Holy Crap. Water Really does Spin in Opposite Directions in the North and South Hemispheres

The idea that water drains in opposite directions in the northern and southern hemispheres has been going around for years. Everyone from PBS and the BBC, to The Simpsons and Obi Wan himself have weighed in on the debate. But amazingly, they’ve all been wrong – and so was I.

In their latest, and perhaps most epic collaboration to date, science communicators Destin of Smarter Every Day and Derek Muller of Veritasium joined forces to settle the score, once and for all. Not only do the two cross-continental videos bring together some of our favorite YouTubers, but thanks to the editing wizardry of Gordon McGladdery, they were made to be played simultaneously. The result is something I’ve never seen before (even better if viewed on two devices), so bust out your gear, press play, and get ready for a double dose of science.


To unravel this mystery, Destin and Derek set up the exact same experiment in both hemispheres: first, in Sydney, Australia (34-degrees-south latitude), and then two-years later in Huntsville, Alabama (34-degrees-north latitude). In each location, a 1.5 meter (5 ft) kiddie pool was filled with water, left to settle, and drained. Surprisingly, the water actually did whirl in different directions.

The experiment revolves around the Coriolis effect, a force caused by the rotation of the Earth on its axis. This effect causes hurricane winds to rotate counter-clockwise in the northern hemisphere, and clockwise in the southern hemisphere, so in theory, it should do the same to draining water. But as we’ve seen time and time again in past experiments, it doesn’t.  So, what’s going on?
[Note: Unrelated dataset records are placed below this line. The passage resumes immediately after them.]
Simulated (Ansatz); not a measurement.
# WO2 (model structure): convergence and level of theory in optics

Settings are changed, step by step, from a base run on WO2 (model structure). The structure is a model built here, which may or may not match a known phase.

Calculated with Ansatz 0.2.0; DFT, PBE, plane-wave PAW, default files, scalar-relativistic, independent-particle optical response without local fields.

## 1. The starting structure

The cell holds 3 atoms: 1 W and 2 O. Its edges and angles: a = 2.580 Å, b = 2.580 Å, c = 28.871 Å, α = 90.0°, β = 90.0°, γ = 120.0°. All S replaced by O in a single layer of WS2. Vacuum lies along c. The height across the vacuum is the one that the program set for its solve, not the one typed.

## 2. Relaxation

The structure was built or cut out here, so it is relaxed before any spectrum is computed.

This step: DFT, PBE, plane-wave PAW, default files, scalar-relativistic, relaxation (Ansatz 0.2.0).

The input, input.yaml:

The problem with most previous attempts, the team explains, isn’t actually the science, but the experiments themselves. For starters, most toilets have jets under the rim, which determine direction of flow. So conducting a Coriolis experiment in your porcelain throne is automatically a no-go. “And in any container of water,” adds Muller, “there’s always going to be some kind of angular momentum – meaning the water isn’t going to be perfectly still [to begin with].”

The Earth rotates one time every 24 hours, but the water in your sink or bathtub makes a rotation in just a few seconds. That water is spinning ten thousand times faster than Earth, which minimizes the Coriolis effect’s visibility. This means even small ripples, like the ones caused by reaching your hand in to pull the drain plug, are enough to mask it completely.

By using a valve to open the drain in their pools, Muller and Destin created a situation where no forces were acting on the water, save for the one exerted by our big blue dot. “You can see what a tiny little effect it is, and what extreme lengths we had to go to, to see it,” says Muller. “But it’s real, it’s freaking there!” adds Destin with a laugh.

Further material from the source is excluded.